Create Some Not-So-Basic Graphs

Gabriella Valdez
10 min readJan 31, 2023

--

Python’s beginner-friendly graphing using Matplotlib and Seaborn

Python is simply my favorite coding language, but there is so much more to learn. One of the major area’s that's not so focused on was data visualizing. Previously, I learned how to create user functions for creating a linear regressions, circles, and regular geometric shapes with user defined functions using Jupiter Lab but wanted to create more interesting graphs. By reviewing a couple of old notes and reading on official sites for Python, I want to share some learned visualizations that are beginner-friendly with helpful descriptions.

So, here are some visuals that are quick to draft and are more appealing than a basic line plot.

Quick Reminder:

There are some functions and methods that are used for both Matplotlib and Seaborn that may be helpful to understand before checking out the examples below, especially if python is new for you or if needing to brush up on. These are the ones used and their descriptions to briefly read:

  1. arange( ) — A function to create an array in chronological order with a specific spacing from one number to another. The numbers can be whole number or in decimal form. Three input values in this function will follow: np.arange(Starting #, Stopping #, Spacing #)
  2. axis( ) — A method used to control the shape of the figure with respects on the axes. Inside the method is a stringed “value” and usually looks like: ax.axis(‘value’)
  3. concat( ) — A function used for appending, or merging, Series and DataFrames. An important thing to note is that when axis is set to 0 it combines by row index, and if set to 1 it combines by column. An example of its basic structure: pd.concat( Dataframe, Dataframe, axis= (0 or 1) )
  4. Dictionary — Usually spelled as dict. It is a bit different from a list or a tuple but incredibly helpful in creating graphs and data frames. It can be described as a set of pairs with strings immediately followed by a colon, then by strings, a list, or numerical values. Strings on the left of the colon should be listed once, or it will only print the last one typed. A basic structure example could be: {‘name’: [list], ‘another name’: ‘string’, ‘last name’: (tuple)}
  5. grid( ) — Optional function to add lines in the background of the graph.
  6. legend( ) — A function that displays a side box describing the data being graph. The function can be changed in shape, position, font, color, and frame.
  7. random.normal( ) — For creating random values using the normal distribution. Three inputs in this function will follow: np.random.normal( # to center around (or mean), # of how far the random value can increase or decrease from the center, Size of the array).
  8. subplots( ) — One of the functions needed to graph. It has other purposes such as position of the figure on the graph’s vertical and horizontal axes, frame presence, and several others but for these examples it will be used in default: ax=subplots()
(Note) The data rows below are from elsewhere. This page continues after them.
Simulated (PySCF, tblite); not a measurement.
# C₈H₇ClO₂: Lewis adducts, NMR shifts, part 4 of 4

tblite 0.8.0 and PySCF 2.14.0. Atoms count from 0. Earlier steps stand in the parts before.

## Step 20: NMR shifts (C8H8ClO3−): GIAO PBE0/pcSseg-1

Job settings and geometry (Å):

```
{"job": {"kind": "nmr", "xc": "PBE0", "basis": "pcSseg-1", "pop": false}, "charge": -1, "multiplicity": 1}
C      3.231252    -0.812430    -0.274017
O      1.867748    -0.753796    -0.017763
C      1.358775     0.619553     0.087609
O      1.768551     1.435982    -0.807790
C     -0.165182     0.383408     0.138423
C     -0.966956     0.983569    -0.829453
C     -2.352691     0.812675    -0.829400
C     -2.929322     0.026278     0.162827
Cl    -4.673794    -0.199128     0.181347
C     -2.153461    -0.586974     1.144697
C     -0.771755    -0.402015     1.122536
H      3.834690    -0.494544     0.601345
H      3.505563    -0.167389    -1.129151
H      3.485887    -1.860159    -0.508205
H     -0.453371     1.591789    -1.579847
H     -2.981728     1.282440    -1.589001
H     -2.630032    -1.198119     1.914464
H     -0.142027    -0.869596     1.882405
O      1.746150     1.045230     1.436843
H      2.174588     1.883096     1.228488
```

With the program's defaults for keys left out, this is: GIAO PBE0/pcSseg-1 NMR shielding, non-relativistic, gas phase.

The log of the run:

Using ?*function in question without ( )* will also give you a detailed list of how to format and examples. If it is not found, it may require np, pd, or plt before the function.

Throughout this blog the specific colors were found by a site to inspire more colorful graphs: Colorkit

Matplotlib:

To create some graphs, we will have to import, or call on, special libraries. It is necessary to import at least once prior to their purposes. A couple of libraries used for these examples are matplotlib and NumPy. The library matplotlib allows users to create basic to 3D visuals (Matplotlib). As for NumPy, it is used for creating and doing vector/array operations, including matrices and other related math functions (NumPy). Another common library is Pandas, which is used to read data. Although we can use a data frame in the following examples, they were created with arrays for different outputs and a quick re-creation for you.

  1. Stack plot

This type of graph is helpful in drawing attention for a visual breakdown of several sets over a period of time. These sets can also be written as lists and created differently. Since both methods work depending on the data you have, you may want to use a data frame. Below are codes for using lists and using a data frame.

Using Randomly Generated Values
Using a Data Frame
f#Getting started
import matplotlib.pyplot as plt
import numpy as np

#Creating array from 1 to 10
x=np.arange(1,11,1)

#Creating 6 different list in one array
y=np.random.normal(5, 1, size=(6,10))

#Creating the figure above
figure, ax = plt.subplots() #needed to create graph

#Using a list to color y
#Starts with first to last list in y
addcolor=['#798b9e','#a5b1be','#084c80','#6493bd','#bae0fb','#6F63A3']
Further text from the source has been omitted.